Shaad Ali
Writer and Director known for Bunty Aur Bubly and Jhoom Barabar Jhoom

There is a shift from song to action sequences. What was required for big songs is today required for big action scenes. I think there are about five big action films being made in a year… The music scene has changed… The way song and music are approached is not by having an album. They just take one song, whether it’s a remix or the original. They probably need one song for the promotions and one song for the films, and the rest can just play in the background. So films don’t need to go (abroad) for songs so much anymore.

Actually Jhoom Barabar Jhoom was a very small film set in Delhi station at one point, called Sangam Mail. They were waiting for this train to come. The train used to run between Delhi and Allahabad. Once Bunty aur Babli happened, I was done with the heartland business. So then I was in the mood to shift the film it to London. We took the story to London and shot at the Waterloo train station. Once the story was transported, it became easy to tweak. Then the lies that they were cooking up about the places there lent themselves to this whole thing. The story about Lady Diana and all that… The essence of it is still two people sitting at a railway station and chatting with each other, which can happen anywhere in the world… Since Lady Diana was a part of the story, and since she last stayed at The Ritz in Paris, the story went there. We automatically went to Paris and ended up doing a song there.

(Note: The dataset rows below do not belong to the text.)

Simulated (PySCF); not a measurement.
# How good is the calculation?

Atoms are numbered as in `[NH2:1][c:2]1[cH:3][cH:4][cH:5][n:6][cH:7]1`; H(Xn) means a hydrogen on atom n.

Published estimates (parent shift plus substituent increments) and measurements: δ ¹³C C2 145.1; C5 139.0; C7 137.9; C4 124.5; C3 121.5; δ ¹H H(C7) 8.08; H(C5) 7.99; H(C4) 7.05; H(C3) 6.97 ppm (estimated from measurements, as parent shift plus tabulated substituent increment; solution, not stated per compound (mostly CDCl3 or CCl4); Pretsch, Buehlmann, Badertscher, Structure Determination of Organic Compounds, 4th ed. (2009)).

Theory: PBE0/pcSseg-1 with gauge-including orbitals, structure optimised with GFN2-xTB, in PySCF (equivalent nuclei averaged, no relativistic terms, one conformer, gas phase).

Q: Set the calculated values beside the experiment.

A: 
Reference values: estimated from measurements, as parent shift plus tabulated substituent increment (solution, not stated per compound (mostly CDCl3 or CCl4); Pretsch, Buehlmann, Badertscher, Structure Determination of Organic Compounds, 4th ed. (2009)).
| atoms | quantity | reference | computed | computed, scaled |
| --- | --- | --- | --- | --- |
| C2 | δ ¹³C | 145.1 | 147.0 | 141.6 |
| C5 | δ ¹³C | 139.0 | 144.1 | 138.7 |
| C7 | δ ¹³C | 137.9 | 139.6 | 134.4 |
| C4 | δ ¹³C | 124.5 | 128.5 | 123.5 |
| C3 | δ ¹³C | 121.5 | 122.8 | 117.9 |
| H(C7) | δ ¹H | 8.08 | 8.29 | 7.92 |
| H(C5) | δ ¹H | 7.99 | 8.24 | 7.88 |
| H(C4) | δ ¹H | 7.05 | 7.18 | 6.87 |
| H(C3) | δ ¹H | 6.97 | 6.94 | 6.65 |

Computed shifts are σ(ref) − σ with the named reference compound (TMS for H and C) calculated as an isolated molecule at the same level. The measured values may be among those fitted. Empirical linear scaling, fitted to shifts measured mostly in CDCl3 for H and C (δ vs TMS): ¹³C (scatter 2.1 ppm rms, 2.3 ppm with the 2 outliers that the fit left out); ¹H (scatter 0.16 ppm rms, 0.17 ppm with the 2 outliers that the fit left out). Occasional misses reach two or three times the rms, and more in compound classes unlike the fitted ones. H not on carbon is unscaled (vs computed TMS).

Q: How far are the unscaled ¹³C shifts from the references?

I had no clue. I had never been to London in my life. So when we reached, they told me that the station I liked was the busiest in the whole of Europe. The thing that worked for me was that it has a coffee shop on a height, from where I could look at the station and how busy it was. Then I said I don’t want any other station but this one now. So with great difficulty, they said yes.

For Soorma, it was pure economics because we were on a very tight budget. But the requirement we had for this rehabilitation centre was very important. And Belgrade has one of the best in the world. It’s for Olympians and all that. So it was really elaborate. And it was cinematic to look at, too. And it has the Novi Sad palace, and that fort could be the exterior of it… The original one where Sandeep Singh went was not such a great looking one. The shooting of Jhoom Barabar Jhoom changed the way I looked at filmmaking, scheduling, and working.

Because Jhoom Barabar Jhoom’s locations were knitted into the film, they (music team) knew what the locations were. The lyrics have “No mo, Monsieur!”. So it’s there with Gulzar and Shankar Ehsaan Loy. They know where we’re setting the song and what the sound of the song should be. I finish my music way before I start my film. My music is interwoven into the film completely. Gulzaar Saab is involved right from the time the script is finished.

The earth of that place has to feel right for the story. Whether you cook it up or whether you make a set, you can do whatever you want… I’m very happy to be in the world of Sanjay Leela Bhansali, because he has taken me into that world from frame one. Then I’m married to that world. I don’t think of it as anything else, because I know nothing else beyond that world. I’m very in that world. But if I’m not, I’ll find it very difficult to breathe the film… For me, it is an extension of the story. So I need the story to marry in the right place to feel right… The second layer is when it’s not meant to be placed realistically but imaginatively, and then it has to feel right on other levels as well. This is where my imagination also takes that film. And it doesn’t mean from here to the moon or anything… I feel like I should set this film not in Jabalpur but in Kanpur because of just the lake itself or something like that. I need some element to latch on to, which is cinematic.